Stepping Behind The Rhetoric of Digital Transformation

Fundamentally the challenge for current leaders and public sector organisations is the legacy thinking and a business model which is rooted in serving a de facto purpose which is disconnected from the people and places the organisation or leaders serve – Carl Haggerty

Yesterday I chaired an event where the CEO of HACT , Matt Leach, gave us a wicked provocation.

Talk of a digital transformation in housing (he could also have been talking about care, health etc) is rubbish.

It hasn’t happened.


All the talk, all the conferences, all the clubs, the tweets, all the lists of digital leaders – it’s all rhetoric.

Nothing has changed.


We are delivering the same services as we did in 1965. Just with shiny websites and customer portals.

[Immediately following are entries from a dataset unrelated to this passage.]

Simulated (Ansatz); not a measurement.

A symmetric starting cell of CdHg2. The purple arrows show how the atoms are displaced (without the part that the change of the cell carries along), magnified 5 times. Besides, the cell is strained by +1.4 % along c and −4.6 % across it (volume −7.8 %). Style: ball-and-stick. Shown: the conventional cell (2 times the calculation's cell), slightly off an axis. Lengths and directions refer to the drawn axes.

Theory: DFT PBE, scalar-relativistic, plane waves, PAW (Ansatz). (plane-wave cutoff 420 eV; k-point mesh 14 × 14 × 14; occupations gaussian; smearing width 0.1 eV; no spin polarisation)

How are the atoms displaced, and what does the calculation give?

It’s a point that Carl Haggerty also refers to in his must read post . Too many people are claiming that there is digital transformation happening – when really it is just automating legacy processes.

It’s improvement for sure. Less time for customers , less money for providers – but it’s not ‘transformation’, a word possibly even more abused than innovation.

Here’s what transformation could be:

  • Rebuilding your organisation as platform – enabling people to select the suppliers and services they themselves want – rather than the ones that made it through your procurement framework.
  • Rewiring your organisation for the network era – stripping out hierarchy and management and making the, often painful, transition to decentralised decision making.
  • Automating everything that can be automated. But not before stripping out legacy protocols and systems. Decommissioning old world services as you launch new ones, reserving your people for worthwhile jobs that add value to their lives and those of others.
  • Transformation is not about the illusion of radical change (better, faster services, less crap than they used to be) but rather a fundamental rethink of why you exist – and a reshaping of the ways you deliver upon it.

    That said, a few events I’ve been to over the past week have reminded me that many of us are a long way from this.

    For a lot of people closer to the frontline some minor changes could be truly transformative.

    Over the past days I’ve heard the, sometimes sad, reality of people trying to change things whilst their organisation seems to fight against it.

  • Of organisations where social media is still banned, or at least actively discouraged
  • Of organisations where IT departments tell people resources like Yammer and Slack cost £35,000
  • Of people stuck using digital tools that were last updated when Gordon Brown was in Number 10.
  • (As an aside I was told great stories of young people entering the workplace not knowing what Outlook is. Not even realising that Microsoft made anything other than Xbox!)

    For all the talk of transformation we are in an era of digital haves and have nots. And Matt rightly questioned how seriously this agenda is taken strategically.

  • How many social sector organisations have true digital leaders on their boards?
  • How many Chief Information Officers (or their equivalent) are part of the executive function?
  • At the end of the conference I collected up some of the evaluation sheets.

    The first one had scored my slot, 5 out of 10.

    My talk of robots, 3D printing and self management was a world away from what they needed. They just wanted tips on how they could convince their organisation that social media had a business benefit.

    Transformation, like innovation, is all relative. We need to support whatever makes a difference to people.